I’ve recently interviewed a number of people in the horse industry, and I was surprised by a recurring theme. Several people volunteered that it’s common practice to make a mare into a broodmare if her temperament isn’t suitable for using. The thinking seemed to be that if she can’t be worked, at least she can still do something useful, like raise offspring. While I appreciate the desire to find useful work for a horse, I am a bit dumbfounded by the logic of breeding a mare with temperament issues.
Temperament for me is so important. I spend a good part of my day and my energy taking care of my ponies, and interacting with them is one of the paybacks for my effort. I derive great pleasure from ponies coming up to me wanting to say hello and get a good scratch. Ponies that aren’t interested in interacting give me less pleasure and less return on the work I put into them. As a breeder, I want to produce ponies with temperaments that I like and that I find easy to train, so I’ve spent a lot of time over the past decade listening to what other Fell Pony people have to say about the temperaments of their ponies.
I recently read about some research done in France on how equines react to humans. The study involved Anglo-Arabs and Welsh Ponies. Researchers observed the animals interacting with humans from 8 months to two-and-a-half years of age. The two primary outcomes of the study were:
1) “…individual horses and ponies varied in how they reacted to people.”
2) “Those horses and ponies with people-friendly personalities as weanlings continued to be more approachable as yearlings and two-year-olds.”
The study’s authors concluded that “an innate temperament trait influences how a horse interacts with people.” Another interpretation of the results states that ‘people friendly horses are born that way.’ (1)
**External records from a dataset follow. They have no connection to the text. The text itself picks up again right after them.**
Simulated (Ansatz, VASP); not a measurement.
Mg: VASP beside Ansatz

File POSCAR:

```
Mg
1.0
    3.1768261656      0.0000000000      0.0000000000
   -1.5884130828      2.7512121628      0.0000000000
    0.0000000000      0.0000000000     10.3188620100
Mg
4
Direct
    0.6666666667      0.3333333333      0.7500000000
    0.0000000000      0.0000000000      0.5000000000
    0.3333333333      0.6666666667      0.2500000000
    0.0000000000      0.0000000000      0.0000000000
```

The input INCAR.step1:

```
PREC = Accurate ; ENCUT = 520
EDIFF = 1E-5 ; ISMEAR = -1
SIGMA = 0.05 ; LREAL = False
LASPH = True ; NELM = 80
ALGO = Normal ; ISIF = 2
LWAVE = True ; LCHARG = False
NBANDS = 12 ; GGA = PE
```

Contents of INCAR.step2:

Part of me wanted to say ‘duh’ when I read this conclusion. Since I’ve been breeding, it’s been obvious to me that temperament is a heritable trait that can and should be selected for by breeders. In my many conversations with Fell Pony owners and breeders, there are definite patterns in how temperaments pass from parents to offspring. Sometimes temperament traits skip generations. Often the stallion plays a bigger role than the mare. Mares that are standoffish often have offspring that are similar. In my own herd, I’ve culled breeding stock for reasons of temperament.
While I personally felt like the research findings were old news, the results of my recent interviews made me think twice. Apparently the idea that temperament can be inherited isn’t commonly understood by everyone. If a mare doesn’t have a temperament suitable for work, then in my mind she shouldn’t be bred because she might pass her poor temperament. But the people I interviewed said it’s common: if a mare can’t be worked because of temperament issues, make her a broodmare. Unfortunately, the breeder is likely propagating the problem they were bothered by in the first place.
In the most recent newsletter from the American Livestock Breeds Conservancy there is an article on the importance of culling. “Breeders must always consider whether the animals they are breeding will help or hurt the overall breed population.” (2) In any breed, selecting for temperament seems to me to be a way of helping an overall breed population, and putting mares in foal with temperament problems hurts a population. Perhaps the research that found an innate trait about temperament will help influence future breeding decisions for the better of horses, horse breeds, and their humans.
http://www.horsesciencenews.com/horse-behavior/temperament/people-friendly-horses-are-born-that-way.php re: Léa Lansade and Marie-France Bouissou. 2008. “Reactivity to humans: A temperament trait of horses which is stable across time and situations.” Applied Animal Behaviour Science. 114(3-4): 492-508
(2) Shirley, Elaine. “Culling – Sometimes Difficult, Always Necessary,” ALBC News, Volume 28, Issue 3 (May-June, 2011), p. 7.